Nixon couldn’t handle it; odd/even days at the gas pumps merely infuriated drivers.
Jerry Ford couldn’t handle it; his “WIN” (Whip Inflation Now) buttons were a sad joke that guaranteed he’d become a one-term president.
Jimmy Carter made some good progress — particularly with his plan for a “national solar bank” that would provide 20% of the country’s energy by 2000 — but Reagan’s campaign cut a deal with Iran to hold the American hostages until after the 1980 election, ending Jimmy’s hopes for a second term.
By the time Reagan ran for office in 1980, inflation was still a problem; it was an echo of the 1973 oil embargo, amplified by a second oil shock resulting from the 1979 Iranian revolution, again exploding American gasoline prices and cutting economic growth.
By that time, as I detail in The Hidden History of the American Dream, we were desperate.
Reagan — an even more talented actor than Trump (who NBC spent millions training to act for TV cameras) — convinced us he had it all figured out. At first, his promises were vague; something about supply-side economics, “trickle down,” and Laffer Curves that nobody really understood (and George HW Bush initially called “Voodoo Economics”).
Once he took office, America watched with hope and some trepidation as Reagan turned our economy inside-out, massively cut taxes on the country’s thirteen billionaires, repeatedly raised taxes on millions of working-class people, cut and taxed Social Security, stopped enforcing our anti-monopoly laws, gutted federal funds for education, killed off two-thirds of the country’s unions, and, negotiating the GATT and NAFTA agreements, beginning the process of offshoring over 60,000 factories.
Reagan never got inflation below 4 percent and he almost tripled the national debt (from $800 billion to roughly $2.2 trillion), but throwing around those trillions in borrowed money made it seem like the economy was getting better even as wages were frozen by monopolists and a lack of union representation.

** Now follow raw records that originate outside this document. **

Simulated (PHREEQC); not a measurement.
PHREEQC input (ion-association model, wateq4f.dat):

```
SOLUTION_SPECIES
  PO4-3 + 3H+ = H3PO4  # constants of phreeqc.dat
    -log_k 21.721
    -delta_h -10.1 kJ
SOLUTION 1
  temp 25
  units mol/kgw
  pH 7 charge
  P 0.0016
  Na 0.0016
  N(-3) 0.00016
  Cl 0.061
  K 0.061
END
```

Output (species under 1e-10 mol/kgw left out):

And that’s how we got the billionaires.
Back in 1980, nobody in America was rich enough to shoot himself into space on a penis-shaped rocket, and superyachts were a fantasy. The nation’s richest man was shipping magnate Daniel Ludwig, whose net worth — at just a bit below $2 billion — wouldn’t even qualify him for today’s Forbes 500 list; he lived a low-key life and, like most wealthy men of that era, didn’t much involve himself in politics (there were laws back then against rich people subsidizing federal judges or politicians).
But Reagan’s changes in the tax code and destruction of unions led to a 50,000 billion dollar ($50 trillion) transfer of wealth from the pensions, homes, incomes, and bank accounts of middle class Americans into the money bins of the morbidly rich between 1981 and today.
We had only 13 billionaires from 1980 to 1986 but — with Reagan’s final tax cut which took the rate on multimillion-dollar incomes from over 70% down to 28% — that number began to explode. By 1990, there were 99 billionaires in America; today there are over 800 of them, representing a more-than-50-fold increase in just four decades.
Not content with simply grabbing much of America’s wealth for themselves, a handful of our billionaires next reached out for control of our government.
They created media empires, think tanks, and policy centers, both writing and then pushing their own legislation that was dutifully carried into law by politicians they’d bought off. They outright purchased the entire GOP, along with a large handful of elected “problem solver” Democrats.
They set up institutions to seize control of our independent judiciary; five corrupt Republicans on the Supreme Court returned the favor by fully legalizing billionaires buying elections with their Citizens United decision in 2010.
Total spending on federal elections — for president, the House, and the Senate combined — was $92 million in 1980, $103 million in 1984, and $324 million in 1988. How quaint!
Just one billionaire — Elon Musk — spent over a quarter billion dollars putting Trump into office this past fall. Other billionaires jumped in, pushing total 2024 spending over $7 billion (and that doesn’t count dark money, which is almost certainly billions more).
Saudi billionaires jumped in to help billionaire Musk purchase Twitter for $44 billion, turning it, along with an alleged army of Russian-billionaire-funded trolls pretending to be Americans, into a massive megaphone to elect billionaire-friendly Republicans including billionaire Trump.
They’re now building “conservative” colleges and primary schools, funded with state tax money thanks to bought-off politicians, that will educate the generation coming up that billionaires are a necessary and benevolent force in the world.
And we don’t talk about our nation’s billionaire problem because billionaires own or control so many of the nation’s channels of news and discussion from social media to television networks to newspapers.
Even simple, traditional political endorsements get censored; G-d forbid somebody (who won a Pulitzer!) should draw a cartoon showing media billionaires bowing down to our new billionaire president. Or speak out on billionaire-owned social media.
Maybe one day America will join the other 37 OECD “rich” nations in offering to our average- and low-income people nearly-free college and healthcare, removing guns from our streets and schools, housing the homeless, and building modern mass transit.
Maybe our middle class will again become socially and economically mobile, we’ll rid ourselves of over $2 trillion in student debt, and we’ll never again be the only developed country in the world where people lose everything to bankruptcy because somebody in the family got sick.
For at least the next four years, however, we must content ourselves with the proud knowledge that we have more billionaires than any other country in the world. That they now run out government, with their top 1 percent owning fully 40.5 percent of our nation’s entire wealth ($43.45 trillion). As the Forbes “Capitalist Tool” headline gloats: “The 3 Richest Americans Hold More Wealth Than Bottom 50% Of The Country.”
Yep, sure enough: We’re number one! And Trump and the GOP promise to do everything they can to keep it that way.